Craig Watson is the new Director for the California Arts Council. He is currently the Executive Director of the Arts for Long Beach and has also worked in telecommunications. He starts on August 15.

How did you first get involved in the arts?
Just out of college, I worked as the assistant to my sculpture professor as he took on a major public art commission for the library at California State University at San Diego. Shortly after this, I moved to the Santa Rosa area and helped convert an old elementary school into a community art center, and then worked as an assistant director there for the Sonoma County Arts Council. These were followed by a fellowship at the National Endowment for the Arts, helping to found and run Rural Arts Services, a technical assistance provider to the arts in northern California, and then co-directing Santa Barbara Arts Services, where I oversaw the development of the first county-wide cultural plan. Even as these experiences were followed by a long business career, they forever marked me as an arts activist.

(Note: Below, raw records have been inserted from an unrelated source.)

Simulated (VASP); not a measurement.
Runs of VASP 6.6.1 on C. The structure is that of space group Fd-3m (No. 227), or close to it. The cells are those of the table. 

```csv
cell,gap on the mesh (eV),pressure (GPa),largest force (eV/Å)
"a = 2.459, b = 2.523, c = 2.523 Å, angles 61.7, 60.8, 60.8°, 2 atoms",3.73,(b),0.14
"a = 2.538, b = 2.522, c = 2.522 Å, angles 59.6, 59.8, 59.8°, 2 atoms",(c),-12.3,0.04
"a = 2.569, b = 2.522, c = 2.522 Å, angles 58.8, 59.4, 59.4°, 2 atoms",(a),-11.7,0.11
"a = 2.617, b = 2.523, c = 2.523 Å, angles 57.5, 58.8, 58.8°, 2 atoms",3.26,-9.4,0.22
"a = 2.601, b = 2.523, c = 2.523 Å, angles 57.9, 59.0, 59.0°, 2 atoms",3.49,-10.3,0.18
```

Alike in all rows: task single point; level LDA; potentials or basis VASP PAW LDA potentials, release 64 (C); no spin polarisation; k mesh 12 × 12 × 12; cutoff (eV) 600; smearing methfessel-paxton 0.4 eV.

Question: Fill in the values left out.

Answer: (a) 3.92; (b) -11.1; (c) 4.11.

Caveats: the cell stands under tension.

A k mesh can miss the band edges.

What attracted you to the funding side of the arts?
My interest came as a result of my early work in arts management, but also through my later business career. Over the course of a 25-year career in telecommunications, I often had a significant say in my company’s philanthropy efforts. I saw first-hand the impact of financial and resource contributions to the non-profit sector, and some of the most satisfying and worthwhile investments were in the arts.

I had the great joy to serve as the founding chairman of a new Board of Directors to take on the acquisition and fundraising for what today is the Armory Center for the Arts in Pasadena, Calif. The Armory is a highly successful community arts center that provides services and arts education programs to children and adults in the Pasadena area.

I also recognize the important role the arts play in the creative economy of California. I’m not talking solely about the nonprofit arts sector – which alone is a $5 billion industry, as large as the rental-car industry in the state – but also about the innovators and entrepreneurs who drive the state’s economy. Digital media technology, filmed entertainment, product design; these industries are driven by creativity and entrepreneurship, two characteristics that are linked to arts participation and creation. Steve Jobs told a graduating class at Stanford that one of the most influential classes he ever took was calligraphy, because the experience provided the inspiration for Apple’s earliest innovation with typography and design.

What are some of the different challenges of supporting the arts in urban or rural locations?
Some are obvious, like the differences in the resources. Urban areas typically have a greater number of funders. This makes rural arts practitioners highly skilled in stretching their resources in very creative ways. That is not to say that urban arts challenges are any less daunting. Artists and arts organizations in big cities work in highly competitive environments and can have problems breaking through the information and activity clutter.

What sort of projects are you planning?
One of the first orders of business is to grow the program that accounts for more than 60 percent of our current funding: the Arts License Plate. We have set a goal of selling one million plates to California drivers. If we do that, the annual budget for the California Arts Council goes from just over $5 million to $40 million, and funds like this could make a real difference in growing the arts sector in the state. The California Arts Council lost almost all of its General Fund support in 2003. The funds that Californians voluntarily pay for Arts License Plates – the one with the sunset and palm tree motif – now represent the financial backbone of the agency.

The California Arts Council should look to partner with other state agencies where the arts and artists can play a role – corrections, economic development, education and several other areas where the unique problem-solving skills of the creative community can be harnessed.

The California Arts Council has since 2005 emphasized the importance of arts education – both K-12 and life-long learning – in its programming. While the responsibility of providing visual and performing arts education in California schools is with the Department of Education, there is a role the California Arts Council can play. Research from the Hewlett Foundation shows that 89 percent of California K-12 schools fail to offer a standards-based course of study in all four arts education disciplines – music, visual arts, theatre, and dance – and many elementary students have no access to daily arts education.

Has the economy been difficult?
The current economic climate has made things much tougher for the entire arts and non-profit sector in the nation, not just California. But there may be a silver lining. It has forced arts groups to question their traditional ways of doing things. The organizations that I have seen be most successful during this period are keeping their eye on the quality of their art and audience experience, while shedding peripheral activities that have pulled them from their core strengths. Arts organizations must reject what is often referred to as “mission creep” – activities undertaken to satisfy some funder or supporter, that pull the organization away from its core mission.

What are some of the projects that you have been proudest to work on?
In addition to helping launch Pasadena’s Armory Center for the Arts, I would say my work in Long Beach and at the Arts Council for Long Beach is what I’m most proud of. In less than three years, the agency has created the largest celebration of Arts and Humanities Month in the nation. GLOBAL is the umbrella “brand” for Long Beach’s month-long celebration in October. The state’s arts agency can certainly return to a place of significant impact by growing its financial resources. But just as important is growing the California Arts Council’s influence on the quality of life for all Californians by helping to extend the healing and ennobling qualities of the arts and art experiences into every corner of the state.